Romania's Catholic Gypsies Still Struggle Against Poverty and Persecution

CLUJ-NAPOCA, Romania — In the Somesheni neighborhood in the Transylvanian capital city of Cluj-Napoca, nine Catholic Gypsy families live inside un-insulated metal boxes that act like iceboxes in the winter and ovens in the summer.

Scraps of linoleum and cardboard cover a dirt floor that Eva Elekesh says is “ice” in the winter and becomes “mushy” during the spring thaw.

For warmth the family burns plastic and other flammable materials scavenged from garbage. An iron stove leaks noxious fumes. Without electricity, light is supplied from a wick dipped in animal fats, which leaves its mark on the blackened ceiling and in the deep coughs of the Elekesh children.

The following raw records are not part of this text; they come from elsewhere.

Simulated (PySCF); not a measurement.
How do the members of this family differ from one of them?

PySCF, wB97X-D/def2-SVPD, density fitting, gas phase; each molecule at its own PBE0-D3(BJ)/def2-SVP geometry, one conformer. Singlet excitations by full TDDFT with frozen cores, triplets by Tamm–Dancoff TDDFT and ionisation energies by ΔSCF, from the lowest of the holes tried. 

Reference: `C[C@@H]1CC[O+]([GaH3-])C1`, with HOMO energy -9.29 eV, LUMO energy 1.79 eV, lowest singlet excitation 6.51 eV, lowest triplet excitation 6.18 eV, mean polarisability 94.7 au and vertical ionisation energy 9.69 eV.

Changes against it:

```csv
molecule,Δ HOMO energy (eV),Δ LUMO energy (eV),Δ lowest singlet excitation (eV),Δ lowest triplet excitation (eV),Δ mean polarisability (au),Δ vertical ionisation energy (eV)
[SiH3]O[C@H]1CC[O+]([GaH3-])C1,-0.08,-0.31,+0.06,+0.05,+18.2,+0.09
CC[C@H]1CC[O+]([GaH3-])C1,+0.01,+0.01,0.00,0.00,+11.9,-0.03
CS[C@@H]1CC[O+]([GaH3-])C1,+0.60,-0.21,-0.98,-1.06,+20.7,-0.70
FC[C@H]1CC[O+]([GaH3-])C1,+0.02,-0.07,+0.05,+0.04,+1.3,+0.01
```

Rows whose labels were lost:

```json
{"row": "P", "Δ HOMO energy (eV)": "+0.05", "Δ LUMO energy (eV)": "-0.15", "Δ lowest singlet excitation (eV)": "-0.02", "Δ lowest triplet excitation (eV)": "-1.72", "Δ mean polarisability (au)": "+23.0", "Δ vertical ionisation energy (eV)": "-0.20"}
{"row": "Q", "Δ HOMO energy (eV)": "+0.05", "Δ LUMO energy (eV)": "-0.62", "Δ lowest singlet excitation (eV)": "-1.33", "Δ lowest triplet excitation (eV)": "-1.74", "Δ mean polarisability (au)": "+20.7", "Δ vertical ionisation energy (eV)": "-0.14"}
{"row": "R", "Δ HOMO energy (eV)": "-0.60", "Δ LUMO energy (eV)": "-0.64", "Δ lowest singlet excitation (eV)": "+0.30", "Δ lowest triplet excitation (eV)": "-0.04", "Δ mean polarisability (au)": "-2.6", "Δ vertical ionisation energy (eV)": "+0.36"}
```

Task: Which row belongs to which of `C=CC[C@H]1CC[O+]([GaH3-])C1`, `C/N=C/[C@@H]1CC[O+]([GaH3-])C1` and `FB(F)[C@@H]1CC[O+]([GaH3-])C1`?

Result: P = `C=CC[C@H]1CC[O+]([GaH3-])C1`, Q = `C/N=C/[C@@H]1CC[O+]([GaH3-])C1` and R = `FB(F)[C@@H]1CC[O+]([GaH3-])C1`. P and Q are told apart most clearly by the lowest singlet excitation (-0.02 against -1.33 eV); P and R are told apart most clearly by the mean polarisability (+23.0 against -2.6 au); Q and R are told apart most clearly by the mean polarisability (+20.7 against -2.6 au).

Two years ago the nine families lived in the center of the city, where they held jobs and worshipped at the local Catholic parish. After a suspicious fire in the middle of the night robbed them of their homes and possessions, municipal authorities transported them here, alongside the railroad tracks just a couple hundred yards from the city dump.

The circle of corrugated metal homes sits between a group of displaced Gypsies being helped by a Baptist charity organization, which has supplied insulated homes with raised floors. On the other side is a larger community of Pentecostal Gypsies, who worship along with their Western sponsors at a church built inside the commune.

In contrast, the nearby Catholic church no longer offers services because only three elderly Catholics live in the area, said Rose Marie Stolz, director of the local Catholic Charities.

Discrimination

Gypsies (or Roma, as they are more correctly known) are negatively regarded across Europe as beggars, thieves and loveless parents, and are seldom viewed as good Christians.

A century and a half after Gypsy emancipation in Romania, discrimination is still a problem affecting many Roma in their daily lives, in employment, education and worship.

Pope John Paul II has often spoken out against Gypsy persecution.

“It is necessary to overcome ancient prejudice that leads you to suffer forms of discrimination and at times undesirable marginalizing of the Gypsy population,” he said in May 1997 at services honoring Ceferino Jimenez Malla, the first Gypsy elevated to beatification.

Yet few in Romania seem to be listening. Recent polls show that more than 75% of Romanians believe Roma to be criminals, and nearly half support segregation and the right of local authorities to expel Gypsy communes.

Fifteen years after freedom of religion returned to the ex-communist country, 5% of the predominantly Orthodox nation now belongs to Protestant religions. Adventists, Pentecostals and Baptists are today equal in number to Catholics, and many of the Cluj-Napoca Roma have turned from their Catholic faith to the welcoming new Protestant religions.

Manara Gabor, an Adventist convert, claims she now has a closer link to Christ.

“I was baptized Catholic by the priest, but who is the priest?” she said. “He is a man. As an Adventist I am married to Jesus, not with the priest.”

Florin Moisa, an official of the Resource Center for Roma Communities in Cluj-Napoca, said the Roma's relationship with the Catholic Church often depends on the local priest and his sensitivity toward their needs.

“The Roma are more receptive to these new religions,” Moisa said, “and in most cases these groups set up local pastors, someone from inside. They feel it is their church.”

Hard Life

The nine Catholic families who were forced to move to Somesheni have remained true to their faith, but they say they often feel abandoned.

“Caritas helped us immediately after the fire when we lived in the underground shelter, but we never see them anymore,” said Cristian Tsuli, who earns $75 a month as a street cleaner. At the local market, this meager income affords him a daily ration of two loaves of bread, a liter of milk, a stick of butter and a half-pound of meat with which to feed his family of five.

The Tsuli family and others in the compound compensate by rummaging through city garbage bins.

“It is not our responsibility. It is not the Catholic duty but the government who must help them,” Catholic Charities’ Stolz said. “Yes, it is true, it [the Catholic Church] is their Church, but only for the moment. Later they go to the other churches and say we are Baptist or Pentecostal because they have this style.”

Some of the Roma Catholics admit that financial aid could induce them to convert.

“Look, I am not stupid — we have been stuck here for two years. We have children here and if someone offered help I need to accept,” said Elekesh, who complained about being unable to get out the door for work in the morning because of the bodies sleeping on the floor.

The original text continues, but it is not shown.